I’m curious what conclusions you came to after your own assessment, assuming you did one at all.
Hmm, I’m not feeling like you’re giving me any charity here. Comments such as the following all give me an impression that you’re not open to actually engaging with my points:
So you claim.
...
Yet I care enough to be clued into what MIRI is doing, and still find your work to be absolutely without value and irrelevant to me. This should be very concerning to you.
...
one of the things you would learn from the first few chapters of AI: A Modern Approach is the principles of search,
...
further work on decision theory is pretty much a useless
...
assuming you did one at all.
None of these are particularly egregious, but they are all phrased somewhat aggressively, and add up to an impression that you’re mostly just trying to vent. I’m trying to interpret you charitably here, but I don’t feel like that’s being reciprocated, and this lowers my desire to engage with your concerns (mostly by lowering my expectation that you are trying to see my viewpoint).

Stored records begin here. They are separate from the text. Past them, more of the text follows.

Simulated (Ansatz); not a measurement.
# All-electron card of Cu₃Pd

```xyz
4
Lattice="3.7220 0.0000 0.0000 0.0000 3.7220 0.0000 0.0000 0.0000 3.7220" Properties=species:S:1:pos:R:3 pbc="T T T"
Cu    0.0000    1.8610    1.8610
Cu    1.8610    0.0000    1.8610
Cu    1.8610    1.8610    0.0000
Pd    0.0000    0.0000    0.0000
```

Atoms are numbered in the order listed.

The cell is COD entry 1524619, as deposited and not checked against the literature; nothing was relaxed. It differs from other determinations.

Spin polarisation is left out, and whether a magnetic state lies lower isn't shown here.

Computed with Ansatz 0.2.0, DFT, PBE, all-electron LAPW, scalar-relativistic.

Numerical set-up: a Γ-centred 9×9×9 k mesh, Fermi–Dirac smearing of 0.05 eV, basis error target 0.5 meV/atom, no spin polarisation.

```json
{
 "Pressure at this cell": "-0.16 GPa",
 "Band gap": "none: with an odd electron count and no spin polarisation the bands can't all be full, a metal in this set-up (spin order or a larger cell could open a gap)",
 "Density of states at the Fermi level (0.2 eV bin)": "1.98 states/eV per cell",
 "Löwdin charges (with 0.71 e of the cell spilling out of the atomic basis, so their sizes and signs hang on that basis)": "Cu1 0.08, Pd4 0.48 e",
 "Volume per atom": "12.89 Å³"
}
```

I also feel a bit like you’re trying to argue against other people’s points through me. For example, I do not see MIRI’s active research as a “benevolent god only” approach, and I personally place low probability on a “turn it on and walk away” scenario.
Other approaches—whose goal states are well defined—could be achieved in the span of time it takes just to define what a benevolent god friendly AGI would look like.
Analogy: let’s say that someone is trying really hard to build a system that takes observations and turns them into a very accurate world-model, and that the fate of humanity rides on the resulting world-model being very accurate. If someone claimed that they had a very good model-building heuristic, while lacking an understanding of information theory and Bayesian reasoning, then I would be quite skeptical of claims like “don’t worry, I’m very sure that it won’t get stuck at the wrong solution.” Until they have a formal understanding of what it means for a model to get stuck, of what it means to use all available information, I would not be confident in their system. (How do you evaluate a heuristic before understanding what the heuristic is intended to approximate?)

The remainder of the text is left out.